As the falling real-estate and stock markets erode their savings, many people are delaying retirement, electing labour over leisure in uncertain times.
Millions of people of retirement-age stung by the recent economic pall, suddenly are having to reassess their plans – with many forced to quickly change course.
In February, the proportion of people ages 55 to 64 in the work force rose to 64.8 per cent, up 1.5 percentage points from last April. That translates to more than an additional million people in the job pool, according to the U.S. Labour Department. The ranks of those 65 and over in the work force rose to 16.2 percent from 16 percent in the same time span – meaning 212,000 more hands on deck. So far, the numbers for March continue to show a ”sharp” increase, says Steve Hipple, a department economist.

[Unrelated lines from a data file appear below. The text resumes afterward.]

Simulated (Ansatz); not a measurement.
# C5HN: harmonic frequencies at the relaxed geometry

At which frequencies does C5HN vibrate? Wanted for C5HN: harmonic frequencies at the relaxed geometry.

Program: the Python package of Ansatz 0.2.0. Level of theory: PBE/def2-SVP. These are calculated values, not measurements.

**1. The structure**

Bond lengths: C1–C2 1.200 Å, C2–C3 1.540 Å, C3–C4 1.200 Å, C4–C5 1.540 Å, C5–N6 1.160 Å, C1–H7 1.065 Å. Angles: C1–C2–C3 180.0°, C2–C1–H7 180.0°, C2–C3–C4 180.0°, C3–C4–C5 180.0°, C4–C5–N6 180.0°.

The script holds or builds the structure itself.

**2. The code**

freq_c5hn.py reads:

While many Americans are still sitting on large gains from homes and stocks bought years ago, today’s market turmoil is shaping up to be the most painful in decades. Nationally, house prices have fallen 10 percent or so in the past year. And the quarter ended Monday marked the worst period for stocks in 5 1/2 years, with equities off 15.5 percent from their October highs.
The double dip, affecting asset owners of every age bracket, is unprecedented in recent decades. In 1987, property and market values dropped in tandem – but nowhere near the extent to what’s happening now. To document similar conditions, ”you’d have to go back to the era of the (Great) Depression,” says financial historian Richard Sylla of New York University’s Stern School of Business.
With their homes worth less, fewer people feel confident enough to retire, even if they plan to continue living in them. And unlike younger workers, they don’t have years to make up for downturns in the stock market. As a result, they worry that their investments will diminish to the point that they won’t have enough money to get through retirement.